The following article first appeared in The Echo of Cantley Volume 34 no 2, August 2022. This article is made available for the enjoyment of others with the express permission of the Echo of Cantley.
Many dream of the country life, but few realize these dreams. Not so with George Clermont. At the ripe old age of 27, with a young wife, four children (and another on the way), he pursued his 1950’s dream of farming in Cantley. A visionary, “do-er” and otherwise “bon-vivant,” he left a short but meaningful legacy in Cantley’s history.
George Clermont was one of eight children born in 1930 to Samuel Clermont and Irène Prud’homme in Ottawa’s LeBreton Flats “Mechanicsville”. He worked three summers on a farm in the Navan area, an experience that changed his life and those around him. He wanted to be a farmer. In the meantime, he started working as a labourer and a plumber.
While working in downtown Ottawa he frequented the lunch counter of Freiman’s Department Store where he met Raymonde Charron, a young girl from Pointe Gatineau, whose father worked in the bush as a log scaler for E.B. Eddy. They married in 1950 at Pointe-Gatineau’s Église-St-François-de-Sales. In 1957, they bought 198 acres of a mix of forest, cedar swamp and cleared fields in Cantley from Maurice Foley. Their property was bordered by chemins Denis and Taché. Today it includes such newer streets as Clermont, Maricourt, Fauvette and du Huard.
The Clermonts renovated the house on the property (today’s 166 chemin Denis) bringing it to modern standards, including indoor plumbing. For 20 years, George and Raymonde raised five children in a hardworking and pastoral life on the “Ranch”. Starting with six dairy cows and a few rabbits, the farm eventually included pigs and the boarding of many horses. George also had a second job working as a plumber/pipefitter in Ottawa/Gatineau.
For the children, helping around the farm was not an option. The family raised animals, cut and sold wood, and transformed a cow barn into horse stalls for riding lessons and eventually apartments. They built rue Beaumont and houses on rue Denis. George and son Jacques sold rabbits in the Byward Market. Raymonde took care of all the administration. George eventually named the operation “George’s Western Valley Ranch.”
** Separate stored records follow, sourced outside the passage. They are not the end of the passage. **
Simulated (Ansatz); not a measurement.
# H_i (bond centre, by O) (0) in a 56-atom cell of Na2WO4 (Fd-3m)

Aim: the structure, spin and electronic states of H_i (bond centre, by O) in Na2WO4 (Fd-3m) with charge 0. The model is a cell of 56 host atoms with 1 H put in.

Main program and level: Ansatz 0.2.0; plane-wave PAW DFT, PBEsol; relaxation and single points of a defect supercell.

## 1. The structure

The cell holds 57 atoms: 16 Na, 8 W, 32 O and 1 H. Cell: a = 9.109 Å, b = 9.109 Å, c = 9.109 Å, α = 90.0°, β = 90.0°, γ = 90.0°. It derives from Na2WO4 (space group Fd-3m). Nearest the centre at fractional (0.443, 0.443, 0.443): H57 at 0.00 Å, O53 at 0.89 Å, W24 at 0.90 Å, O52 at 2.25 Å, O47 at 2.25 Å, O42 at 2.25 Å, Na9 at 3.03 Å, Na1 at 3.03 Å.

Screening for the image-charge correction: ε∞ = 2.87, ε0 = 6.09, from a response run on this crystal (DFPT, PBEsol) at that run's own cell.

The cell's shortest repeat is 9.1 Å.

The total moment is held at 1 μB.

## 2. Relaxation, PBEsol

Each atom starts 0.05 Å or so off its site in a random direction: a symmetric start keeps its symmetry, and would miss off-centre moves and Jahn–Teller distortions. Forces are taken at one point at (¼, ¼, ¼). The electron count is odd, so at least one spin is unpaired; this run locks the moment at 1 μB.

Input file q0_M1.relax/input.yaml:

The “Ranch” soon developed a regional reputation with rodeos, loudspeakers, bandstands and guided rides featuring George’s Canadians/Percherons/“Buckskins” and Pinto horses. In winter he gave sleigh rides. At age 13, son Jacques remembers proudly riding the lead horse in a parade on Eddy Street in Hull and guiding the 60s Quebec bleached-hair rock group “Les Classels” on horseback after their show to Manoir des Rapides, a hotel and night spot formerly on Highway 307.
Eventually George purchased another acre to build a new house at today’s 142 chemin Denis. He donated its existing small house to local firefighters for practising. In 1976 he sold part of his farm and began installing sprinkler systems full time. He retired as an inspector for sprinkler systems. George and Raymonde spent their last days at that house – Raymonde passed in 1997, George in 2010.
Jacques is their only child still living on part of where the Ranch once was. He worked for Cantley’s Public Works for 22 years. George and Raymonde’s sons, Michel and Pierre, and their grandsons, Yves and Roch, continued the Clermont sprinkler installation tradition. Their children Nicole, Jean and Pierre live in Gatineau, Québec City and Mexico/Lac Grant (near Messines) respectively.
George Clermont’s legacy in Cantley is simple — the “rue Clermont” where “The Ranch” used to be and the fact that two of his five children (Michel and Jacques), their three children and George and Raymonde’s many great-grandchildren continue to live and call Cantley their home — a legacy many of us aspire to.